And soon, just about all of it will be replaced — but the goal is to keep the building at the corner of South Beaver and West Market streets looking "virtually the same," according to developer Joe Musso.
The historic National House building at 57 W. Market St. is looking to undergo a makeover that would include a section-by-section replacement of the old porches that surround it.
Pending the city's approval, developers will work their way around the building that holds the Holy Hound Taproom and three stories of apartments over the course of the summer, Musso said. They'll replace the floors as well as the green columns and railings, and and they'll do some work on the soffits, but they'll keep the same cream-colored slats, he said.
Right now, it's all wood, but the replacement columns would be fiberglass and the floors would be composite, Musso said.
The original National House Hotel was built in 1828, and hosted Charles Dickens and President Martin Van Buren, according to York Dispatch archives. Musso said the decks were built in the 1890s, but some owner in the 20th century removed them, maybe around when a department store moved in during the 1950s.

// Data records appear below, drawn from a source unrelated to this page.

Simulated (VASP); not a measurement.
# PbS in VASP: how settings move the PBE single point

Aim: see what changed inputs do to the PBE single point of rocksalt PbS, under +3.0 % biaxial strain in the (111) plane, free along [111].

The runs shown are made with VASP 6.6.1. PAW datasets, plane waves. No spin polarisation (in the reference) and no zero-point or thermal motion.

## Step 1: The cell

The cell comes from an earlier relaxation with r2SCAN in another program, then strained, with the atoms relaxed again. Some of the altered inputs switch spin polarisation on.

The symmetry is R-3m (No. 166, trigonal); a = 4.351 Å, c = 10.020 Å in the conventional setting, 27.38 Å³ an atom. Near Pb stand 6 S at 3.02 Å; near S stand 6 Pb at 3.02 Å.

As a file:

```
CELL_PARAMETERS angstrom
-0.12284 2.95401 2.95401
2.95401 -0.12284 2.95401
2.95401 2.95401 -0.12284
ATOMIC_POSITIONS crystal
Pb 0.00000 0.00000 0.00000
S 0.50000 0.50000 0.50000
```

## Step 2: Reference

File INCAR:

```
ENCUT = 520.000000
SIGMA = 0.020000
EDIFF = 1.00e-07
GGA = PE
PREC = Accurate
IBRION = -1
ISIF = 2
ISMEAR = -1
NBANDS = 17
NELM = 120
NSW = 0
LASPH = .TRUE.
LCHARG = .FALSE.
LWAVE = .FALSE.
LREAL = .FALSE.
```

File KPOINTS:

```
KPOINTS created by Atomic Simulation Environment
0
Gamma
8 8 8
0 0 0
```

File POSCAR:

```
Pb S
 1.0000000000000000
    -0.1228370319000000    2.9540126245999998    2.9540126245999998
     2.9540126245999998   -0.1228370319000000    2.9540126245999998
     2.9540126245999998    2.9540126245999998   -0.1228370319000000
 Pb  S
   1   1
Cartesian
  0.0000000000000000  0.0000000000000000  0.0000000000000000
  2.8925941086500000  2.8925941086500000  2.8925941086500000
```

A restoration project in the 1980s returned the facade to it's original form based off old photos from the porches' first years, and brought back the decks. With only minor repairs, the wooden porch structure around the building has remained for the three decades since. But now it needs to be overhauled, Musso said.
"The owners at this point both for aesthetic and safety purposes would like to get this done," said Musso, a former city council president who runs Musso Development Services.
The building is owned by Sherman Property Management.
This property's located in York City's historical district, so the project needs the city council to grant it a certificate of appropriateness. This is standard protocol for work on a facade on a building in that district, which extends a ways around the city's downtown core. Someone wanting to undertake a project such as this has to present it to the city's Historical Architecture Review Board — HARB — which then gives a recommendation to council on whether the certificate should be granted, based on how well the project would conserve the history of the building.
HARB gives its blessing to projects more often than not, and council usually — but not always — goes with what HARB recommends.
During Thursday's HARB meeting, Musso more or less emceed a presentation to the board, speaking about the planned work before introducing several people specializing in in different parts of the project to go into more detail. They presented to the board for about an hour before HARB voted to table the proposal until next meeting. Musso said that was the point of the presentation — to get HARB's input on what they're proposing before the developers make a final proposal, which will probably happen next time.
HARB members had several questions for the presenters about the nitty-gritty aspects of the project, such as the exact level of heat reflectiveness of whatever paint they're planning on using, but seemed largely supportive of the major elements of the project.
Board chair Dennis Kunkle said the fact that Musso was talking about replacing the porches' wooden floorboard with a wood-like composite likely wasn't a big deal.
"We don't care that much if you don't see it from the street," he said after the presenters produced samples of what the composite would look like.
Musso said there's still some aspects of the project they need to iron out, such as what paint the developers plan on using on the fiberglass columns, and how they will brace the railings so people can lean against them. He said he plans on working that out in the next couple of weeks so the developers can present at the May 26 HARB meeting. If the board votes on it that day, its recommendation would then get passed along to council for a vote during that body's June 7 meeting.
If all that works out, Musso said, they plan to start work quickly and wrap up the project by the end of the summer.